Monday, 16 July 2012

Post Harrogate

Having attended the Harrogate meeting (now an agenda) I wish to articulate a few post meeting thoughts here. Firstly many thanks to the organiser Niall Warry who among other things ensured that the agenda was tightly kept to, meaning that it went without a hitch (or seemingly so) and also thanks to WfW for the lift. The meeting was great to have the opportunity to put faces to 'internet' names.

Like many others I'm a veteran of such things, yet rather than suffering an overdose of corporate flim flam where the only benefit is the free food, this meeting had a sense of purpose attended as it was by people with a deep passion to make our country better.

Given the tight timetable it was probably unrealistic to expect a declaration to be fully formed which could be signed by us all at the end, and so it proved. Many good points were raised and trying to whittle them down in to 6 concise 'demands' is not easy, although proposals such as separation of powers and a constitution had general agreement by virtue of being raised independently by several groups.

I did feel though at times, discussions got bogged down with too much detail. Our demands have to be simple and concise and if they're good sound proposals the detail will naturally follow. As an example of the problems detail causes, when I arrived back home yesterday, I was debriefed (or intensively 'grilled' depending on how you look at it) on my weekend by Mrs TBF. While she has an interest in politics or at least how it affects her directly the discussion of separation of powers (a very good proposal) veers off into political theory territory. Now she understood once I explained it, but that's the point - it took explanation. I feel therefore as a demand it could be phrased as 'a directly elected Prime Minister': simple concise and easily understood. And the outcome of which is precisely the same - separation of powers.

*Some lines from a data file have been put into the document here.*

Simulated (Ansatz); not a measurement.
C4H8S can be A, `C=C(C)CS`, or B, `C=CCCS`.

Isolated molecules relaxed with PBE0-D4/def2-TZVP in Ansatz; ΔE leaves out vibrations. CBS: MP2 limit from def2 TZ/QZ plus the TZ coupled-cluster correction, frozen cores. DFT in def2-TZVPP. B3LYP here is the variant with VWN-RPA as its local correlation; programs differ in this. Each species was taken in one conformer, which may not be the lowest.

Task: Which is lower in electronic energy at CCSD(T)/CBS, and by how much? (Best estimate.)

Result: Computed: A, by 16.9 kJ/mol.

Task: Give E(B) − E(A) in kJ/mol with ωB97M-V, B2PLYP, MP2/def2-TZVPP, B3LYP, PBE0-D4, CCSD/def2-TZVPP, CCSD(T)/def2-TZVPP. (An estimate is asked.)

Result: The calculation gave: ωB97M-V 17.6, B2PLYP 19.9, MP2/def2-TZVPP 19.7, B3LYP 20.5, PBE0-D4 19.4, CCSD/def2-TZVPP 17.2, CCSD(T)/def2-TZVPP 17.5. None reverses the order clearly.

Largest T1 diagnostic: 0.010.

On another note, one subject I meant to raise, but unfortunately forgot was establishing a principle (not one of the demands) of methods. A invitable source of conflict is likely to emerge should the movement gain traction between peaceful or more belligerent methods. This is a conflict which blighted Chartism, Women's Suffrage and more notoriously Irish Republicanism. I feel it's important to try to negate this potential problem from the outset establishing a principle of peaceful methods within the current framework, as tempting as it is to want to line certain people up against a wall.

These are a couple of my immediate thoughts...more to follow.

12 comments:

  1. good points raised and good to meet you TBF

    I for one subscribe to the rule of law and would not wish to see violence as a means no matter how much fustration and anger I feel at times.

    if we advocate violence then we fail, TPTB will simply have the excuse they want to quash our movement.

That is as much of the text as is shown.